CCR Responds to the FASB’s Proposed ASU on Crypto Assets

A PDF of the below Comment Letter can be downloaded here »

Ms. Hillary Salo
Technical Director
Financial Accounting Standards Board
801 Main Avenue, PO Box 5116
Norwalk, CT 06856-5116

Dear Ms. Salo,

This letter is submitted by Financial Executives International’s (FEI) Committee on Corporate Reporting (CCR) in response to the Financial Accounting Standards Board’s (FASB or Board) Proposed Accounting Standards Update, Intangibles – Goodwill and Other – Crypto Assets (Subtopic 350-60): Accounting for and Disclosure of Crypto Assets (Exposure Draft or proposed Update).

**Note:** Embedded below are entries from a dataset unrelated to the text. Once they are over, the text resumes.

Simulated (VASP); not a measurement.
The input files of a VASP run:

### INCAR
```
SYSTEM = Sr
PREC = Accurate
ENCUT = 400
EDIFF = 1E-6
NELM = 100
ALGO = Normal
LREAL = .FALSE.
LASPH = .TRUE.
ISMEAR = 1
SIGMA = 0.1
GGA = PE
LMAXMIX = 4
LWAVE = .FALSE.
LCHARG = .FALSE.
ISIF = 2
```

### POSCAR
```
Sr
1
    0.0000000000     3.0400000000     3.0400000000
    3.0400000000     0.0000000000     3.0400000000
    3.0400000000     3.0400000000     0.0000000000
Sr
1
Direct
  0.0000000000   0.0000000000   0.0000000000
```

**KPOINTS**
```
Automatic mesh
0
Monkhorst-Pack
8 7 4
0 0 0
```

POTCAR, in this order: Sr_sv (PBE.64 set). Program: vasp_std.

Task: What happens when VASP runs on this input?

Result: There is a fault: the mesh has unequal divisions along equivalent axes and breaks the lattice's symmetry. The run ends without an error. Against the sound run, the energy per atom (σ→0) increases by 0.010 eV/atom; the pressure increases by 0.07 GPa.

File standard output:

FEI is a leading international organization comprised of members who hold positions as Chief Financial Officers, Chief Accounting Officers, Controllers, Treasurers, and Tax Executives at companies in every major industry. CCR is FEI’s technical committee of approximately 50 Chief Accounting Officers and Corporate Controllers from Fortune 100 and other large public companies, representing more than $12 trillion in market capitalization. CCR reviews and responds to pronouncements, proposed rules and regulations, pending legislation, and other documents issued by domestic and international regulators and organizations such as the U.S. SEC, PCAOB, FASB, and IASB.

This letter represents the views of CCR and not necessarily the views of FEI or its members individually.

Executive Summary

We support the Board’s responsiveness to stakeholder requests to improve the accounting for and disclosure of crypto assets. As crypto assets continue to evolve and become more prevalent, we appreciate the Board’s attentiveness to provide explicit guidance in this area, which we also mentioned as a priority topic in CCR’s comment letter in response to the FASB’s 2021 Agenda Consultation. In our letter, we offer broad support for the amendments in this proposed Update. We generally agree with the scoping criteria and provide a suggestion for eventually expanding the scope to include other relevant assets. We are strongly supportive of measuring crypto assets at fair value and share a recommendation related to the accounting for transaction costs. CCR also generally supports the proposed presentation and disclosure requirements and provides specific feedback for consideration related to the reconciliation requirements. Lastly, we indicate support for the cumulative-effect transition approach and elaborate on the implementation time entities will need to adopt the proposed amendments.

Scope and Measurement

Overall, we find the proposed scope criteria to be understandable and operable as it seeks to eliminate transactions that may deviate from mainstream digital assets and scopes out non-fungible tokens (NFTs) and stablecoins. We agree with the Board’s approach to prioritize the issuance of proposed guidance covering pervasive crypto assets (e.g., Bitcoin, Ethereum), while deprioritizing less pervasive and material crypto assets (e.g., NFTs) especially given the wide range of digital and other assets. We also suggest the Board consider expanding the scope to include wrapped tokens, specifically for instances where the asset identified in the token relates to Bitcoin or Ethereum, as part of a follow-up project, shortly after completing this project. We agree with the Board’s decision not to slow progress on this current project and suggest they continue to monitor market developments to determine whether additional updates to the standard are warranted in the near future.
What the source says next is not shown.